Request By:
Ms. Norma Skoog
The Kroger Co.
1014 Vine Street
Cincinnati, Ohio 45201
Opinion
Opinion By: Steven L. Beshear, Attorney General; By: Suzanne Guss, Assistant Attorney General
This is in response to your recent letter in which you asked this office for an opinion on whether a Ford Motor Co. giveaway of automobiles conducted on Kroger supermarket premises will jeopardize wine and beer licenses held by the Kroger Co. You state that, by arrangement between Kroger and Ford, customers will register for the contest at individual supermarkets and that no minimum purchase is required for registration.
Under KRS 243.500(7) a beer or wine license will be revoked or suspended if the licensee permits or sets up, conducts, or operates on licensed premises any lottery or gift enterprise. "Lottery" and "gift enterprise" are defined as a gambling scheme in which the participants pay or agree to pay consideration for chances to win something of value; the winning chances are determined by a drawing or some other method based upon chance. KRS 528.010(5).
The automobile giveaway contest you have described in your letter loes not appear to fail within the definition of a lottery or gift enterprise. In Commonwealth v. Malco-Memphis Theaters, 293 Ky. 531, 169 S.W.2d 596, 598 (1943), the Kentucky Court of Appeals stated:
". . . There can be neither legal nor moral objections to the gratuitous distribution of money or other property whether by direct gift or by selecting the donees by lot or chance. Such plan or system involves no element of gambling and is not a lottery or gift enterprise within the meaning of section 226 of our Constitution. To constitute a lottery there must be a payment of a valuable consideration for the chance to receive the prize. It is only when people are induced to give up consideration in the hope of obtaining greater returns that the law becomes concerned. . . ." (Emphasis added).

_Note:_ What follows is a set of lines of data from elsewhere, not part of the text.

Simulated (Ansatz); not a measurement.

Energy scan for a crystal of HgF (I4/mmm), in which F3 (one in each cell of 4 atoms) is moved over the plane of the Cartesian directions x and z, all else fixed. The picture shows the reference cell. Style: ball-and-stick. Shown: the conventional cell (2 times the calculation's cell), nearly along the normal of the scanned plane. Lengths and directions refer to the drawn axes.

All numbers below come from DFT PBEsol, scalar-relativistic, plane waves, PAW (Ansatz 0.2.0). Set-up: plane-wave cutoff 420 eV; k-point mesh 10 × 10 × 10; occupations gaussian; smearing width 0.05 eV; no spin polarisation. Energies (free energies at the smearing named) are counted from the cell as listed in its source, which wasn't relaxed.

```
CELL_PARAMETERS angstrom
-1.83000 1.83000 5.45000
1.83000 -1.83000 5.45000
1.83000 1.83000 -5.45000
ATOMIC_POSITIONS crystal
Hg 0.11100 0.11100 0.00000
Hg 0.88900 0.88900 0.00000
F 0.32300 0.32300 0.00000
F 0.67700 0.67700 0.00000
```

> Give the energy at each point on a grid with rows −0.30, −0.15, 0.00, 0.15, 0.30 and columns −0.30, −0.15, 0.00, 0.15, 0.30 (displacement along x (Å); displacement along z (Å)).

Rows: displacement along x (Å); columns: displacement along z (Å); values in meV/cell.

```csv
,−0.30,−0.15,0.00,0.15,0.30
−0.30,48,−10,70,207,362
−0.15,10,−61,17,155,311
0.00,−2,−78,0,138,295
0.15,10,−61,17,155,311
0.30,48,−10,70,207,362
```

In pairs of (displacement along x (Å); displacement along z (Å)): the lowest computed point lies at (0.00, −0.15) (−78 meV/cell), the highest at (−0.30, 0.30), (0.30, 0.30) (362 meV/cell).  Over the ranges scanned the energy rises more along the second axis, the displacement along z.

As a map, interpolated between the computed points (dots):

So long as the public does not pay valuable consideration for the chance to win an automobile, your "giveaway" contest will not be considered a lottery or gift enterprise. The mere act of entering the business premise to register for the contest or pick up free chances does not constitute valuable consideration. However, should the chance of winning the prize be "part of the inducement" to purchase goods, the contest would be violative of § 226 of the Kentucky Constitution and the beer or wine license subject to revocation or suspension pursuant to KRS 243.500(7). See OAG 81-146,
It is the opinion of this office that the proposed Kroger-Ford "giveaway" contest does not involve consideration and therefore complies with the laws of this Commonwealth.